Building Your Horseshoe Pit
The first thing that you need to do is mark off the right dimensions for the court with a pit at each end. The complete playing area should be 48 feet (14.6 meters) long and 6 feet (1.8 meters) wide. At each end, there's a 6-by-6-foot box that contains both the area where the players pitch and the pits themselves, each of which should be 3 feet by 4 feet (1 by 1.2 meters) in area [sources: NHPA, SportsKnowHow.com]. Use paint or chalk to mark where everything goes.

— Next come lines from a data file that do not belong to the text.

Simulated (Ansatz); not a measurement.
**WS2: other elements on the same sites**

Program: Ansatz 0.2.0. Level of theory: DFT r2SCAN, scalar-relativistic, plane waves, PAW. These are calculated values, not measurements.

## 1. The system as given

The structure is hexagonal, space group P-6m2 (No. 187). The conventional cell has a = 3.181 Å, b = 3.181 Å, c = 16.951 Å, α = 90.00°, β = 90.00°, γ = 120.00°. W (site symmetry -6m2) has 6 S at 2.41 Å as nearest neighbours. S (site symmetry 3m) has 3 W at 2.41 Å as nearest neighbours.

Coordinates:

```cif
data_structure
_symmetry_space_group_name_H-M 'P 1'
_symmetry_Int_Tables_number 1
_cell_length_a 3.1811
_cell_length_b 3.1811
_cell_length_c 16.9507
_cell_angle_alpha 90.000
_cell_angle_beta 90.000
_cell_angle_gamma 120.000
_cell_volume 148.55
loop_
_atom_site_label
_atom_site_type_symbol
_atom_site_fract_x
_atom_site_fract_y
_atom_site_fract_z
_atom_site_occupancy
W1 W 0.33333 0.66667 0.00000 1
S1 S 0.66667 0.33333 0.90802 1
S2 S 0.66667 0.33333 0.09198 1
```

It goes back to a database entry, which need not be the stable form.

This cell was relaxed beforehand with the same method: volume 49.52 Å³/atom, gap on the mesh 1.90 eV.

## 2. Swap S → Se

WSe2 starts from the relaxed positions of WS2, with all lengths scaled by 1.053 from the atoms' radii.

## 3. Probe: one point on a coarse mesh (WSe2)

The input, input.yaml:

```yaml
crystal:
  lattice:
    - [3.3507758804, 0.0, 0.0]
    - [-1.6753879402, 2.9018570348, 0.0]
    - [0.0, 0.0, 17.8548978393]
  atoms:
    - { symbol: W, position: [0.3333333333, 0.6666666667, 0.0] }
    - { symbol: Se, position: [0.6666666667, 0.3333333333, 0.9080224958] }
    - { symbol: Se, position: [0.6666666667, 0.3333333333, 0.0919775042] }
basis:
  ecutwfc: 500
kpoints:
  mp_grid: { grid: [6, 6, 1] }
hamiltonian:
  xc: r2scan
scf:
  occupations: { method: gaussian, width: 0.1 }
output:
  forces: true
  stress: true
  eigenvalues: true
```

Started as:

Next, it's time to dig the pit and set up the stakes. The pit doesn't have to be too deep — 8 inches (20 centimeters) or so is great. Dig out a hole in the center that's roughly another foot (30 centimeters) or so. Position the stake so that it's sticking precisely 14 inches (26 centimeters) out of the ground, and angled at a 3-inch (7.6-centimeter) slant from where it comes out of the ground. If you're using the bucket as a base, then pour the cement around it, and let it harden a little [sources: Boga, NHPA ]. Then shovel the clay into the pit, a couple of inches at a time, and pack it in [sources: Beam Clay].
Now, dig out the areas around the pits and along the edges of the court, and lay the flagstones. You don't need to dig very deep, just enough so that the stones are solidly seated in the ground.
Now it's time to build the backstop. Use the sledgehammer to pound the deck posts into the ground. Then use your electric screwdriver and the wood screws to attach the boards to the posts. Make sure it's all nice and sturdy [source: M&M Horseshoe Company].
When that's finished, you need to get some NHPA regulation horseshoes, which you can buy from a variety of Web-based dealers or sporting goods stores. Horseshoes designed for horses won't work as they're not uniform in size. Look for ones weighing 2.5 pounds (1 kilogram) with openings no greater than 3.5 inches (9 centimeters) [source: NHPA].
Author's Note: How to Build a Backyard Horseshoe Pit
I've only pitched horseshoes a few times, and those were strictly casual games in someone's backyard during a cookout, on a non-regulation court where the competitors lubricated themselves with a few beers beforehand. So I was surprised to learn that horseshoe pitching, at its highest level, is a serious sport. The greatest horseshoe pitcher of all time, Alan Francis, is capable of getting a ringer 90 percent of the time—which is three times the success rate of an all-star caliber baseball hitter at the plate.